How to Grow Cucumber in the Greenhouse

Summer would not be the same without cucumber for sandwiches and salads. If you have a greenhouse, cucumbers are fairly easy to grow, and a couple of plants will reward you with a constant supply of fresh fruits. If you have a sunny, sheltered spot on the patio, some greenhouse varieties are worth trying outdoors, too.

You can grow cucumbers from seed, but ready-grown plants are widely available in garden centres and are easier to look after if you do not heat your greenhouse earlier in the spring.



If you start to heat your greenhouse through the spring, sow the seed in March, otherwise wait until April.


Sow the seed now if you do not heat your greenhouse. Sow seed singly in 7-cm pots containing good multipurpose compost. Seed of the all-female hybrid varieties is very expensive, so use enough to raise a couple of plants and store the surplus seed for next year.

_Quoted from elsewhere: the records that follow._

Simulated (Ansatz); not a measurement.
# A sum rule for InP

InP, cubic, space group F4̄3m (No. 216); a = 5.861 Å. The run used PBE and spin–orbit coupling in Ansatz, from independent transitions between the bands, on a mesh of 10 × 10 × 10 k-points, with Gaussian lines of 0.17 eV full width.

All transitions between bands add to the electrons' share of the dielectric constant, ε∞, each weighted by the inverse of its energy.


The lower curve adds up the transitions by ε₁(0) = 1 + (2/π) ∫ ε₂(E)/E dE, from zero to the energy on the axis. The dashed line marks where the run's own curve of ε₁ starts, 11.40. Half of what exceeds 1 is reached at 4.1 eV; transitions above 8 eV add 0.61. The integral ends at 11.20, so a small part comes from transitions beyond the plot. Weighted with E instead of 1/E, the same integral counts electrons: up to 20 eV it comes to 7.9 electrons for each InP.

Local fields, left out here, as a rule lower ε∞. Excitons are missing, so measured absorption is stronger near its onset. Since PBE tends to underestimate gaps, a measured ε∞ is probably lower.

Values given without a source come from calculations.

You will need a heated propagator to maintain a minimum temperature of 25°C, and somewhere warm to grow the young plants on. Cucumber seeds should germinate in about three days under ideal conditions. You can germinate them in an airing cupboard, but transfer them to a warm, well-lit windowsill as soon as the seedlings emerge. Pot them on into a larger pot (12cm is ideal), as soon as the first leaves have fully opened. This avoids disturbing the roots by potting on several times.


About four weeks later, when the young plants have four or five leaves, they should be ready to plant out. But wait until early June if the greenhouse is unheated. Harden them off carefully if you have raised them indoors.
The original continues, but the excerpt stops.